A Powerful, but Minimal Document Markup Language?
demi asks: "Okay, I'm looking for markup language to keep documentation in. The primary features I'm looking for is power--for example, I want tables to be at least as easy to describe as they are in HTML, and have similar power; output-independence--I want it to produce good-looking HTML and good-looking printed output, and I don't want to fiddle with typesetting at all; and I want it to be minimal--in particular, I don't want to have to markup paragraphs, these should be recognized in the same way POD or LaTeX does. POD is not powerful enough (no tables, headers, etc.). LaTeX is too oriented toward presentation, DocBook XML and SGML require too much markup, and Texinfo is really the same deal. I know I could roll my own but I'm looking for something standard-ish. My documentation will be focused on policies and procedures. Any suggestions?"

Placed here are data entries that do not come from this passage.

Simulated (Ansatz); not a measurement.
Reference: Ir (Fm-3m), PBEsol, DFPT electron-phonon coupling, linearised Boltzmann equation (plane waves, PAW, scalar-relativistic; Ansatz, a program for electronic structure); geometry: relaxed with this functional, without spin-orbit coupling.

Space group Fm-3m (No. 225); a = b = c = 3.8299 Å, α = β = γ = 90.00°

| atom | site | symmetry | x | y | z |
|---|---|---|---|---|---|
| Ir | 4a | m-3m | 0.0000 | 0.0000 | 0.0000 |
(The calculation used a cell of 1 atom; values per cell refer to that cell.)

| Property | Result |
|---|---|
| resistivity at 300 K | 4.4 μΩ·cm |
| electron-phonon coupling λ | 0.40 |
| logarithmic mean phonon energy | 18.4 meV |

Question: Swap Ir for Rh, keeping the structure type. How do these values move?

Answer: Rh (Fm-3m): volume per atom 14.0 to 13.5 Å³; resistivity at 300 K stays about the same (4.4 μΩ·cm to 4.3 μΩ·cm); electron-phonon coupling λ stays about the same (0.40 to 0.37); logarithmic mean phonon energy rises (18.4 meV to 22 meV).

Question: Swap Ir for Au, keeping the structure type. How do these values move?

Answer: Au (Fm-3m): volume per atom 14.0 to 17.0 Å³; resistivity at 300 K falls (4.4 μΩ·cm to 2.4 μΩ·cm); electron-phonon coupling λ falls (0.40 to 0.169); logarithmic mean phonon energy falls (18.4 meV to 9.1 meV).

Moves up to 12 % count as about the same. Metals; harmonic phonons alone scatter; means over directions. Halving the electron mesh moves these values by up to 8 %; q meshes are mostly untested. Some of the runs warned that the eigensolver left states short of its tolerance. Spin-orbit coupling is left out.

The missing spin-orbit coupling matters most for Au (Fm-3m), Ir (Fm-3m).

I'd still suggest going with DocBook, even though it has a lot of markup. You can mostly fix that problem with a good text editor. Any decent editor will have quick-keys that makes your life much easier, and you'll benefit from all of the existing tools.
This is what you need. Outputs to HTML, Latex, XML. Easy to write, easy to read.
I've heard very good things about txt2tags but I haven't used it myself. It's used to generate the pages of Dicas-L which hosts a famous Brazilian mailing list which sends daily computer related tips.
Gustavo.
Have a look at Markdown. It's like other text languages, but has 'fallback to HTML' easily available and is designed to be standards-nice:
http://daringfireball.net/projects/markdown/
There is also a flavour which guarantees XML-wellformedness, called xMarkdown (you can find a link to it on the Markdown list).